Well, since the ordering relation is $|$ (divides), then, you can rephrase the "least upper bound" question as "what number, is divisible by 6, 10, 14, and 15, and such that no divisor of it is itself divisble by 6, 10, 14, and 15". Now, "is divisible by x" is the same as "is a multiple of x", so we see that we want a multiple of 6, 10, 14, and 15 that is not itself a multiple of such a multiple. A candidate is the least common multiple (or lcm) of 6, 10, 14, and 15. This will be divisible by all of those, and furthermore, we can prove it is the desired least upper bound since it is not divisible by another such multiple, since such a multiple would have to be a smaller one, but it's the least one (note that if $n | m$, then $n \le m$. Since $n \ne m$ in this case, $n < m$). We have $\mathrm{lcm}(6, 10, 14, 15) = 210$, so 210 is the least upper bound.

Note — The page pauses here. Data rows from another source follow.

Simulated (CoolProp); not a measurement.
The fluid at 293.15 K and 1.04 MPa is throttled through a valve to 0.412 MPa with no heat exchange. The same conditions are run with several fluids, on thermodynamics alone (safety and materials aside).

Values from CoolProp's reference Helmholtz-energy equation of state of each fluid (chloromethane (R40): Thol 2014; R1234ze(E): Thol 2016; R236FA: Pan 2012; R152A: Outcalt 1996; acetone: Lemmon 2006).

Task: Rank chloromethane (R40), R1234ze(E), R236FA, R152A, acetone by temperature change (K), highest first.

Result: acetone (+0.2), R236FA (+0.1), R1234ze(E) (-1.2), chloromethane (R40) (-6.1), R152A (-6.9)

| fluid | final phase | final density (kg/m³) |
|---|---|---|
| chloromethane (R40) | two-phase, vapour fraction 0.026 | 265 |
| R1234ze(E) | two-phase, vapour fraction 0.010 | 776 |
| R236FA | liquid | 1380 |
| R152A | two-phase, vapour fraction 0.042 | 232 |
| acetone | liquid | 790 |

Now, for the greatest lower bound. We can rephrase this as "what number is a divisor of 6, 10, 14, and 15, and such that it is not itself a divisor of such a divisor". A natural candidate is then the greatest common divisor (or gcd) of 6, 10, 14, and 15. This will be a divisor of all of those. To prove this is the desired number, we merely note that if it was a divisor of another such divisor, then there would be a larger common divisor, but it's the greatest one. We have $\gcd(6, 10, 14, 15) = 1$. BUT!!! $1$ is not in the set! So, there is NO greatest lower bound. There are in fact no lower bounds at all, since there are no common divisors except $1$!